Sony forecasts first annual net loss in 14 years
TOKYO (AP) – Sony Chief Executive Howard Stringer acknowledged Thursday he had not gone far enough with cost cuts and efforts to combine entertainment with electronics as his company projected its first annual loss in 14 years.
"More has to be done and more can get done," Stringer said at a hastily called news conference at Sony's Tokyo headquarters. "We have a long way to go."
Sony Corp. said it will offer early retirement to employees at its prized TV division, seeking to trim personnel costs there by 30 percent. It is also slashing jobs at its movies, music and game businesses. Sony did not give a head count target for the reductions. It said it is cutting 1,000 temporary workers when it closes one of two TV plants in Japan.
Stringer said he and two other top executives, including President Ryoji Chubachi, will give up their entire bonus, which would halve their annual pay, according to Sony. Other executives and managers will see lower pay.

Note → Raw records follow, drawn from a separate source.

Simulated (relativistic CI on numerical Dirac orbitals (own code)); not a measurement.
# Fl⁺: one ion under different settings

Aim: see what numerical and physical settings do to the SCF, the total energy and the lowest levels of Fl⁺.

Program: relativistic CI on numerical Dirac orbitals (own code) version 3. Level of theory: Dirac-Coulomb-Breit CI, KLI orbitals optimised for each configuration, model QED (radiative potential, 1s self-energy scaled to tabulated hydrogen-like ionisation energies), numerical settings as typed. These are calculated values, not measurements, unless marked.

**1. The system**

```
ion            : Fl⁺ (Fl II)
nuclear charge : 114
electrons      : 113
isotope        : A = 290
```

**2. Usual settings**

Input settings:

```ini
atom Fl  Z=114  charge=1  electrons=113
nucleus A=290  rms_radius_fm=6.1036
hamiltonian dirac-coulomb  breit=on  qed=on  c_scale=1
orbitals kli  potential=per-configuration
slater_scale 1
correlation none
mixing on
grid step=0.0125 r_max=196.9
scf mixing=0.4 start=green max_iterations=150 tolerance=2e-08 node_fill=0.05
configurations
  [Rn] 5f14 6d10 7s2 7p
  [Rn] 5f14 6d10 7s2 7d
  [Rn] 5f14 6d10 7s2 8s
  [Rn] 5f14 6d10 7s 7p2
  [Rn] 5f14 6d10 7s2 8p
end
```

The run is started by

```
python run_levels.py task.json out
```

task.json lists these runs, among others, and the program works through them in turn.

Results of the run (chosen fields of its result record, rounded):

But Koya Tabata, electronics analyst at Credit Suisse in Tokyo, was skeptical about Sony's prospects.
"There was no change to his strategy. What he said was more of the same," he said of Stringer's remarks. "And that's bad."
Last month, Sony had already said it would cut 8,000 of its 185,000 jobs around the world and shutter five or six plants – about 10 percent of its 57 factories. It would also trim 8,000 temporary workers who aren't included in the global work force tally.
Stringer said Sony needs carry out management decisions from the top more quickly to fix its problems.
"There is still a lot of the old Sony, and not enough of the new Sony," he said.
Battered by slumping sales and a strong yen, Sony expects to sink into a 150 billion yen ($1.7 billion) net loss for the fiscal year through March, a reversal from 369.4 billion yen profit the previous year.
"The massive economic upheaval being experienced across the globe is sparing no one in the consumer electronics world," Stringer said, adding that details of the additional steps will be announced in April or May.
The last - and only - time Sony reported a loss, for the fiscal year ending March 1995, the red ink came from one-time losses in its movie division, marred by box office flops and lax cost controls.
Sony joins some of Japan Inc.'s biggest names in painting bleak outlooks. Toyota Motor Corp. is forecasting its first operating loss in 70 years – although it says it will eke out a small net profit.
Sony, which makes the Walkman player and PlayStation 3 game machine, also lowered its sales forecast for the fiscal year through March to 7.7 trillion yen, down 13 percent from the previous year.
Welsh-born American Stringer, who in 2005 became the first foreigner to head Sony, has repeatedly promised to get Sony's sprawling businesses to work together to deliver on innovative products that exploit Sony's rich movie, game, music and other entertainment content to sell hardware products.
Sony made important errors in recent years, falling behind in flat-panel TVs and portable music players.\
Company officials said a reason it was continuously in the red in its TV unit was that it was difficult to adjust the purchasing of panels amid volatile price changes. Sony no longer makes liquid-crystal display panels on its own, and has a joint venture with Samsung to procure panels.
The efforts announced Thursday are expected to save Sony 250 billion yen for the fiscal year ending March 31, 2010.
Other measures include outsourcing software development in India, signing deals for making cheaper products in emerging markets, and reducing advertising expenses.
Sony has taken a beating from the global slump that crimped consumer spending during the critical year-end shopping season. It is particularly vulnerable to the strong yen since about 80 percent of its sales come from overseas. The dollar has dropped to below 90 yen recently from as high as 117 yen last year, eroding with it Sony's foreign income.
In October, it lowered its forecast to a 150 billion yen ($1.7 billion) profit. But conditions worsened since then, as profitability worsened not only at its core electronics unit but also at its video game, movie and financial businesses, it said.
"We must move ahead with reforms, but my mission is to also nurture innovation," Chubachi said. "We will become a strong Sony."
The company's stock fell 51 yen, or 2.6 percent, to 1,938 yen. The earnings revision was announced after the market closed.